Teacher Appreciation Day

Seven Letters of Appreciation

Yesterday I had a rough teaching day in one of my algebra classes. In fact, I emailed some of my trusted math teacher colleagues and told them that I was about to lose it.  I was trying to help my students in the final preparations for their state test (which they are taking as I type), and several of them were not, let’s just say, “as engaged as they ought to be.”   When I thought about this later, I wondered if it was my problem and not theirs.  Maybe I am too intense?  Maybe I need to think about what they want and need and not what my expectations are?

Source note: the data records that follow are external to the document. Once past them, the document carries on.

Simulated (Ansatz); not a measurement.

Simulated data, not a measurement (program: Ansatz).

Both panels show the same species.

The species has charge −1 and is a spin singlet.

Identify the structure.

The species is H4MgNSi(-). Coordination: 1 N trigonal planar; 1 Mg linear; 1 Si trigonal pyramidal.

Last week I asked them to write their name, the date they were testing, and the room they were assigned on the front of their practice test booklet.  Then I explained how there would be two sessions, one in the morning and one in the afternoon and that there would be a lunch break in the middle.  When I collected the booklets after class to give feedback on their progress with the problems, I noticed that one student had only written his name and “lunch break”.  There’s a reality check for you.  

This morning I found seven letters of appreciation in my mailbox.  These letters were not written by my AP Calculus students, nor by my students with As and Bs.  These letters were written by my struggling students.  The letters must have been written as part of an English assignment.  I am not sure what the specific directions were but each of these students in his or her own way thanked me for helping them learn, for my patience, for my time, for my humor, and for basically not writing them off.  Here is an exerpt from one letter:  

I wanted to thank you for how much you have helped me this year.  Even though you have got on my nerves and I have got on yours. I just want you to know that you are the best math teacher I’ve had hands down. 

All of the letters are raw and real.  Here’s an excerpt from a different letter: 

One day I know I will look back and wished I would have tried a lot harder in your class.  Again, thank you for dilling with me and hopefully I will have you next year.  

Teachers don’t do it for the money.  High school math teachers especially.  Please take the time to thank your teachers or your past teachers or your children’s teachers this week!  We don’t want mugs or candy so it won’t cost you a dime.